In order for parents of teenagers to better understand their adolescent youths, old notions will have to be accepted for what they truly are: old notions. It used to be parents—and scientists alike—thought we only have once chance to stimulate our children’s brains: during infancy, and if we miss that chance, it’s too late to hope to significantly influence their intelligence quotient. But science and technology of today are rapidly proving such old notions simply aren’t true.
By now, I’m hoping we all have opened our minds up to the emerging truths about the human brain, particularly in regards to the Teenage Brain. Personally, I’ve had quite a challenge changing my own dispositions toward my teenage son; maybe by the time our daughter is a teenager, I’ll be better at showing compassion and staying lovingly engaged in their lives, when they’re both teenagers.
The marvelous thing, in my opinion, about all of this stuff about brain science, is ALL of us…even adults into old age…can improve our brains and increase our intelligence and keep our brains lively and adept, instead of growing dim and sluggish.
In his book, The Myth of the First Three Years, John Bruer, debunks the long-held beliefs we only have 3 years, from our children’s infancy, to significantly influence our kids’ intelligence. We now know, we have all their lives! Surely, children learn languages most readily when their very little, but isn’t it great to know our teenagers, as difficult, moody, and impulsive as they can be, are also open for positive input from us, and are surprisingly receptive to our advice, counsel, and rules…if we’re compassionate of their feelings and struggles, and show them trust [tempered with loving counsel toward caution and consequences].

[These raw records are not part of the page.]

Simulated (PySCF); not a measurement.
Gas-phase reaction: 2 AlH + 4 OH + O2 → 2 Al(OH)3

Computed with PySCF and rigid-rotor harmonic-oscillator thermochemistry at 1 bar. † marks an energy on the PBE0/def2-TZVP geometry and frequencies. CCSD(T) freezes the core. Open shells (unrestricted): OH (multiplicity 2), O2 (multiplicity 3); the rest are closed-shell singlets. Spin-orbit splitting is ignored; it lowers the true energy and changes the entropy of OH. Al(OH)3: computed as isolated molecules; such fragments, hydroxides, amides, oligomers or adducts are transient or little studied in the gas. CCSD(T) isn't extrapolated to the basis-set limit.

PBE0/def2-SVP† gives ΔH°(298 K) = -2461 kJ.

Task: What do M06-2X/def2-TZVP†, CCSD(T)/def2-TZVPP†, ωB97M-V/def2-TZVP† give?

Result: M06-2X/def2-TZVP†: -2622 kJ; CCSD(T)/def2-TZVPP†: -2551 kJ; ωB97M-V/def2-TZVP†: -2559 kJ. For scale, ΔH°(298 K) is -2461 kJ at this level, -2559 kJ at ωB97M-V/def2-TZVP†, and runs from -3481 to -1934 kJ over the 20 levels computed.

Dr. Jay Giedd, a neuroscientist at the National Institute of Mental Health who was featured on the PBS Special Report: Inside the Teenage Brain says:
“The best thing parents can do [for their teens] is spend loving, quality time with their children…”
Ellen Galinsky, a social scientist and President and Co-Founder of the Families and Work Institute, said there are enduring lessons for parents:
“Teens are actually yearning for more time with parents…”
More from Ms. Galinsky in a moment.
In the PBS special, Inside the Teenage Brain, one insightful mother who displayed a remarkable rapport with her TYPICAL teens [there’s footage of these sisters arguing with their jerky, big brother], warned against pushing teens away. Yet another mom pointed out how it’s crucial to “enable” kids to talk to us as parents, about anything WITHOUT fear of reprimand, ridicule, or being discounted just because they’re not adults. She said kids are a lot more attuned to what’s going on than what parents give them credit for [I’ve been astounded, myself, by the truth of this in my own kids].
Finally, from Ellen Galinsky, who discovered a surprising—yet touching—truth about kids’ perceptiveness, and a tremendous opportunity for parents and youth to bond greatly. It’s a bit long, but I urge you to please read it. I’ve include a few paragraphs as snippets, but the context is changed in no way, whatsoever:
“There’s a feeling sometimes among parents that when your kids turn into teens, that you’ve done your job in a sense, that it’s the peers who have the greatest influence, and that your influence is a lot less. That’s not what I heard from teens, particularly if they have a halfway decent relationship with their parent, which doesn’t mean that you don’t fight or disagree or they don’t make your life miserable. It doesn’t mean that. But if they feel like they’re respected, if they feel like they’re listened to, if they feel like they’re valued, they really want adults to help shape their views about world. They want adults to tell them about the world and how it works…
It was a real surprise to me, and I think it’s a surprise to parents whom I talked to — how often kids worry about their parents. We think about our worrying about our kids. But the kids actually worry about us, and they primarily worry because we’re tired and stressed. One out of three worries about his or her parents often or very often, and two-thirds worry some of the time. …
Ms. Galinsky was asked, ‘When you ask the kids whom do they admire, whom do they say?’
“When you ask children whom they admire, they often talk about their parents. If they have a good relationship, they talk about their parents.”
“Another surprise was I asked kids what they were going to remember most from this period in their life, and I asked parents to guess what the kids would say. And parents almost always guess the big event, the vacation, the wonderful family reunion, you know, the five-star kind of family thing. And kids talked about the very small, everyday rituals and traditions that say to them “We’re a family.” So those everyday things that we do really matter a lot.
One child talked about that when she came down the stairs to go to school, her dad said, “You go, tiger, you go get ‘em,” and that was what she was going to remember most from being a young person. Another child talked about being in bed and the wake-up song — this was not a little kid. But his mother always sang a wake-up song, and that’s what he was going to remember most. … That says to parents, “Have those rituals, have those traditions. Those are important, even with teens.”
To read the entire segment of Ellen Galinsky’s comments, from where I took these, visit this link: http://www.pbs.org/wgbh/pages/frontline/shows/teenbrain/interviews/galinsky.html
I hope my comments and sharing these things has inspired you to seek to be more compassionate and loving not just toward your teenagers…but toward all people.